After nearly a decade of declaring broadcast radio near death, a touch of reality is beginning to seep into the internet radio discussion.
Digital pundits now admit that local radio is far from dead. And you won’t believe what they think will save internet radio.
Writing at Engadget.com, Brad Hill, former VP of AOL, admits that American use of local AM/FM radio hardly budged between 2001 and 2011:
So it’s evident that people are dipping their toes into various forms of internet radio without abandoning their terrestrial stations.
Dipping their toes?
Mr. Hill is way too kind to internet radio.
As we have repeatedly shown here at Radio Insights, large numbers of people have sampled various streaming services, but the numbers are tiny compared to American consumption of local radio.
But in the digital world, hope springs eternal.
In the digital world, pundits believe a major disruption is always just around the corner, just one gadget, one line of code, one algorithm short of a major breakthrough.
The latest digital straw pundits are grasping at is Apple’s iRadio.
While admitting that internet radio hadn’t hurt local radio much yet, he notes that Michael Robertson CEO of DAR.fm, feels that Apple’s recently announced iTunes radio service will accelerate consumer adoption of internet radio:
There’s no question that it will change from 10/90 (digital/analog) to 90/10 because FM cannot compete with the benefits of internet-delivered music.
What’s odd about quoting Robertson is that DAR.fm is a broadcast radio time-shifter. According to the website:
DAR.fm is a service that lets you record radio stations and shows so you can listen whenever you like. Please browse the site to find some radio to record.
The home page lists suggestions that include Rush Limbaugh, Rachel Maddow, Glenn Beck, Sean Hannity, Stephanie Miller, and many other broadcast talk shows.
Noticeably absent are internet originated shows.
Apparently Robertson hasn’t found any internet content worth recording, so he has built a business model around recording AM and FM shows.
After declaring Internet radio flawed, flailing, and failing, Hill finally gets around to the point of his piece. Internet radio can succeed only if it has compelling content!
Yes, Internet radio needs content!
After a decade of watching Internet radio sputter and stall, at least one digital pundit has finally admitted the problem: Internet radio doesn’t have compelling original content! Local radio continues to succeed because of it does.
And Hill has a solution:
It is up to Apple, or Google, or Rhapsody, or Spotify, or Pandora, or Amazon, or another internet player to break down the perceptual walls within which internet radio is trapped, developing content or importing stars that will compel users to commit more of their attention to the platform.

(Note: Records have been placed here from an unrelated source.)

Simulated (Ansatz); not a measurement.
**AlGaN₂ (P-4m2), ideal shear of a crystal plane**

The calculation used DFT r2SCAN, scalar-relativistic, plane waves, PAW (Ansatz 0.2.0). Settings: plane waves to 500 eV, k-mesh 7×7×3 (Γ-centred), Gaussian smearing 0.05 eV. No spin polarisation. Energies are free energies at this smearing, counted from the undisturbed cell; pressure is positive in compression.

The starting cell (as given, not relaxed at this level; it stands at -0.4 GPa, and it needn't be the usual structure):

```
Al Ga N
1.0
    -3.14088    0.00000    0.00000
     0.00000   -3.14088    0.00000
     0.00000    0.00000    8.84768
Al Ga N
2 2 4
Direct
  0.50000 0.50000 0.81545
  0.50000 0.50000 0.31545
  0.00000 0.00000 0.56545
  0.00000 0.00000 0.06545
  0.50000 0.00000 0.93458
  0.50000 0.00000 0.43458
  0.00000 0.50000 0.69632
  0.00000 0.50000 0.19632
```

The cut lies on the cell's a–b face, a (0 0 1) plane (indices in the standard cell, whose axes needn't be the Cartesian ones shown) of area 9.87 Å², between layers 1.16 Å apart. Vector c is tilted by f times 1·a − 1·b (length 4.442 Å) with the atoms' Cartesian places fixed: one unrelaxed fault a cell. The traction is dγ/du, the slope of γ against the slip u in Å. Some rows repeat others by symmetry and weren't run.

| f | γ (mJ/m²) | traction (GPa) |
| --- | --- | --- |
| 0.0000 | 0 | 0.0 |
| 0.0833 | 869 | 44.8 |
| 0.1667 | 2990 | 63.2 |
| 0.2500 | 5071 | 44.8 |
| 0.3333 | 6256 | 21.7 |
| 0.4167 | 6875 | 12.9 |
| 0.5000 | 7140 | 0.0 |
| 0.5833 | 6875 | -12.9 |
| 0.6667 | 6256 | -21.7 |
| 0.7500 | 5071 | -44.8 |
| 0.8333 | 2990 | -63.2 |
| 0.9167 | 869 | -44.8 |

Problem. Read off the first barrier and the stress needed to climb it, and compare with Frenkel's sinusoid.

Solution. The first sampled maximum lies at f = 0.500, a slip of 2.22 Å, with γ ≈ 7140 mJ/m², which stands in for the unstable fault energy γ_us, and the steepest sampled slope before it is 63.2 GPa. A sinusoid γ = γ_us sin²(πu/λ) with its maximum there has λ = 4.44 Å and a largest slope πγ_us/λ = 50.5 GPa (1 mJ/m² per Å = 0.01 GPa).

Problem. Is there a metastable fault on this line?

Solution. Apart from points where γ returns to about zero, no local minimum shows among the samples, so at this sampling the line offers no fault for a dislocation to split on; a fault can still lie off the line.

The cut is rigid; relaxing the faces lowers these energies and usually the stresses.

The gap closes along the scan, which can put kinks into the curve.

Well that’s simple enough.
Of course, internet radio is now twenty years old. Internet radio isn’t new. It’s not novel any longer.
If any major internet company knew how to create compelling content, it would have already tried.
Remember how Google was going to create original content for YouTube? How’s that going?
Hill’s alma mater, AOL, has been trying to create compelling product for years. So has Yahoo.
Internet companies are brilliant at creating new technologies to steal and repurpose content created by others (like DAR.fm), but they are really lousy at creating original content.
Amazon create original content? Not likely. Apple? Forget about it. iRadio is about selling more tunes on iTunes, not creating original content.
Hill reveals the depth of his naivete when he closes with this:
Technology alone might not be enough to disrupt the nearly 100-year-old technology of terrestrial radio. But technology plus killer content can do it.
Technology has nothing to do with success. It's all about content.
The continuing success of local radio proves that compelling content trumps technology.
The danger is that local radio is starting to pay more attention to delivery systems than content. Radio is distracted and somewhat intimidated by digital competitors, and is responding in the wrong way.
Too much energy and attention is focusing on platforms. Meanwhile, product innovation is lagging. Radio hasn’t created a new format in decades.
In that sense, Hill has a point. If local radio stops innovating and creating compelling programming, it opens the door for internet radio.
If local radio falls into this trap, broadcast will have lost a tremendous advantage.